Adaptation to African Infrastructure and Consumer Needs

Leapmotor’s REEV technology is designed to tackle the challenges posed by Africa’s limited charging infrastructure and energy constraints. While new energy vehicle sales more than doubled between 2023 and 2024, they still account for only 3% of total new vehicle sales – a reflection of range anxiety and the lack of charging stations in rural areas.

The REEV system provides a practical solution by allowing drivers to refuel at regular petrol stations when charging isn’t an option. Its 1.5L petrol engine consumes just 0.3 liters per kWh of electricity generated, making it an economical choice for long-distance travel across Africa’s vast landscapes.

Positioning itself as a tech-forward and budget-friendly brand, Leapmotor is also tailoring its Advanced Driver Assistance System (ADAS) with over-the-air updates to better suit local driving conditions.

5. BAIC

BAIC

Market Penetration Strategy

BAIC is expanding its footprint in Africa through a smart dual-hub manufacturing strategy, with Egypt serving as its primary production and distribution center. In June 2025, the company joined forces with Alkan Auto in Egypt to establish a dedicated EV plant, aiming to produce 50,000 units annually by 2030.

This strategy helps BAIC sidestep high import tariffs while taking advantage of regional trade agreements, making its vehicles more accessible to African buyers. Alongside its Egyptian operations, BAIC runs a $226 million manufacturing facility in South Africa, which has been producing vehicles since 2018 with an annual capacity of 50,000 units. By focusing on local assembly, BAIC not only cuts costs but also positions itself as a competitive player by offering advanced technology at attractive prices. These local manufacturing efforts further solidify its market presence.

Local Manufacturing or Assembly Initiatives

The Egyptian plant is expected to begin operations by late 2025, with plans to reach its full annual capacity of 50,000 units within five years. This move aligns with BAIC’s broader goal of making EVs more affordable while contributing to Africa’s green transition. Notably, transportation accounts for about 24% of the continent’s carbon dioxide emissions from fuel combustion.

Stephen Dyer, Partner and Managing Director at AlixPartners, highlighted the appeal of Chinese EV brands:

"Chinese EV brands are particularly strong in smart vehicle features… They also offer appealing designs and solid mechanical performance at relatively affordable prices, which helps attract African consumers".

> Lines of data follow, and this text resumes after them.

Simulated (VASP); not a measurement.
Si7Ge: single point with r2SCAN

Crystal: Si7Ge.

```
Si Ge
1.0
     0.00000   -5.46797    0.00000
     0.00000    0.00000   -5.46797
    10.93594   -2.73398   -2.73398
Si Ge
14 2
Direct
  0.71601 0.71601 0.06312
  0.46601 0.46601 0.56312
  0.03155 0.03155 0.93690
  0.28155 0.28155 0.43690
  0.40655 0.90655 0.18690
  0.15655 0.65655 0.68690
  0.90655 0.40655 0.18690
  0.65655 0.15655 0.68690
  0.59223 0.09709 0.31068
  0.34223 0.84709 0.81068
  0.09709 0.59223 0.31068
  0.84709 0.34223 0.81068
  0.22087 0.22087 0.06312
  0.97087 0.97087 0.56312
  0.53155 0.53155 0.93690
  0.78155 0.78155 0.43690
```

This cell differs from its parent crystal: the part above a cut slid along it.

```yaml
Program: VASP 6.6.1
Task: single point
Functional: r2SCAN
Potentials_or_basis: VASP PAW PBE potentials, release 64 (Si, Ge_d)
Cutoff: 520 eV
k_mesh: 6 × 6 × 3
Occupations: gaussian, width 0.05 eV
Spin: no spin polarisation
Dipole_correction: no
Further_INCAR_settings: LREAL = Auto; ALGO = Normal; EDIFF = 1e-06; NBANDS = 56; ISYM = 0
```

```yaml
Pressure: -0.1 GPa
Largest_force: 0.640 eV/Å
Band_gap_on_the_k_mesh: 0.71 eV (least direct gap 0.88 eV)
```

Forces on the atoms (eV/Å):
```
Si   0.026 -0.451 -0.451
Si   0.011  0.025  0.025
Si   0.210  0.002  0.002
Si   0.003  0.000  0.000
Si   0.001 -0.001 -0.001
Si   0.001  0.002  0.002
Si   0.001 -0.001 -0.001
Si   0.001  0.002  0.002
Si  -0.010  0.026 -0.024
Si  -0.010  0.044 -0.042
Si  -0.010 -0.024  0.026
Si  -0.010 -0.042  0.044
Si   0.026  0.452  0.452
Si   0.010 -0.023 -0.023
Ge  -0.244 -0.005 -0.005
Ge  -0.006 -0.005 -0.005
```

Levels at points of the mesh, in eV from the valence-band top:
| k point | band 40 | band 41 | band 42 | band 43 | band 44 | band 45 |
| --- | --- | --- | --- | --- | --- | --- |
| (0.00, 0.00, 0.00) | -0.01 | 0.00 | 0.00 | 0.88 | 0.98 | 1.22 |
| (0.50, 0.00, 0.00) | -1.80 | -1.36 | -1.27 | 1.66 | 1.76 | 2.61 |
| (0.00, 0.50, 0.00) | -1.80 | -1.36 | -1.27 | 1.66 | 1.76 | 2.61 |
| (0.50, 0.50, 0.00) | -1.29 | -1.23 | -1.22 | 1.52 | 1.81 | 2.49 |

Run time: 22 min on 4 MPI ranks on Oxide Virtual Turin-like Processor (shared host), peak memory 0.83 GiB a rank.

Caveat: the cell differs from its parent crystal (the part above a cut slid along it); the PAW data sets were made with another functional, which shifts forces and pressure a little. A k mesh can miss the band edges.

Adaptation to African Infrastructure and Consumer Needs

BAIC recognizes the unique challenges of Africa’s infrastructure and adapts its offerings accordingly. The company prioritizes affordability and cutting-edge technology, integrating features like intelligent cockpits, ADAS (Advanced Driver Assistance Systems), and competitive pricing. Leveraging advanced Chinese battery technology and software, BAIC enhances smart vehicle functionalities to appeal to tech-savvy buyers across the continent.

In addition to providing affordable EVs, BAIC’s local manufacturing efforts contribute to job creation and help build the technical expertise needed to support and maintain electric vehicles throughout Africa.

6. Neta

Neta

Market Penetration Strategy

Neta has chosen Kenya as its starting point for entering the African market, seeing the country as a strategic gateway to Southern, Central, and Eastern regions. In June 2024, the brand marked its African debut by opening its first flagship showroom in Nairobi. Instead of focusing on private car buyers, Neta is targeting the commercial transport sector – particularly taxi and ride-hailing services. This approach leverages the high daily mileage of these vehicles, maximizing the cost-saving benefits of electric vehicles (EVs).

To address the challenge of limited consumer credit access, Moja EV, Neta’s partner in Kenya, collaborated with financial institutions to create a system where taxi drivers receive ride payments directly into their bank accounts. This setup helps drivers build verifiable financial histories, making it easier for them to qualify for vehicle loans.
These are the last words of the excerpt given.